Struggling CPG giant looks to A.G. Lafley for salvation

Taking a page from the JCPenney playbook, Procter & Gamble is turning to its former CEO to help save a consumer products giant beset by agitated investors and an R&D pipeline that has fizzled in recent years, according to Businessweek.

A.G. Lafley is returning to run the world's largest household products maker, replacing Bob McDonald in the midst of a major restructuring. Lafley is taking on the roles of chairman, president and CEO, effective immediately, while McDonald is set to retire on June 30 after 33 years at P&G, Reuters reported.

The Economist's Schumpeter column wrote that McDonald never seemed entirely comfortable in the leading role he accepted in 2009 at the firm where he had worked for three decades, especially as growth slowed and an activist hedge-fund run by Bill Ackman started to lobby for management change.

McDonald was thought to be in jeopardy of losing his job last summer after a string of reductions to profit forecasts frustrated analysts and investors, and Ackman barreled onto the scene, unveiling a $1.8 billion stake in the company, Forbes reported.
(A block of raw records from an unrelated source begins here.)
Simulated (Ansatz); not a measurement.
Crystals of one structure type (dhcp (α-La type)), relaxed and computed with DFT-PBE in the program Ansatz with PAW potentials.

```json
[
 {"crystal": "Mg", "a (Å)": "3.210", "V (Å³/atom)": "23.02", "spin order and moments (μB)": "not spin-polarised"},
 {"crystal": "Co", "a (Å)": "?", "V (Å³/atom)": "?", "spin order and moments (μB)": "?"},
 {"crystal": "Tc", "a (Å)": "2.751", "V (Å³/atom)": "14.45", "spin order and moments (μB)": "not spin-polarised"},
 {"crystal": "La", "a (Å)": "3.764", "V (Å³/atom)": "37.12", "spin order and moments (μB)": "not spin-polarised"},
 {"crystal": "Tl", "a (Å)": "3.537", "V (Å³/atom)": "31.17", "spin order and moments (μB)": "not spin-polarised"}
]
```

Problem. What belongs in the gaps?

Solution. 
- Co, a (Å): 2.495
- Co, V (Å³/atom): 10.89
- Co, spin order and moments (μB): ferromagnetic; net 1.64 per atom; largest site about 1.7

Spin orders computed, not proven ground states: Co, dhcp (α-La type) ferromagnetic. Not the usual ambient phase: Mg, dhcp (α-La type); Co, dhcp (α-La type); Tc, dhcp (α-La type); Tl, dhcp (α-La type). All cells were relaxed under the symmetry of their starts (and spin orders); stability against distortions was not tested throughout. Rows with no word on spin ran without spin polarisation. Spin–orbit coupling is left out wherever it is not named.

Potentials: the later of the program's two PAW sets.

The move, Reuters said, comes as some investors have pushed for faster improvements from the maker of Tide detergent and Gillette razors. P&G unveiled a $10 billion restructuring program in February 2012. Since then, it has cut thousands of jobs and taken other steps to speed up its operations, improve its success with new products and better its performance in fast-growing emerging markets and larger, developed markets such as the United States.

"Bob retired, the board called me and I felt like duty called. I'm back to help maintain the business momentum and keep this productivity program going," Lafley told Reuters.

There was no single reason for McDonald's retirement, Lafley said. "I think it's a number of personal reasons."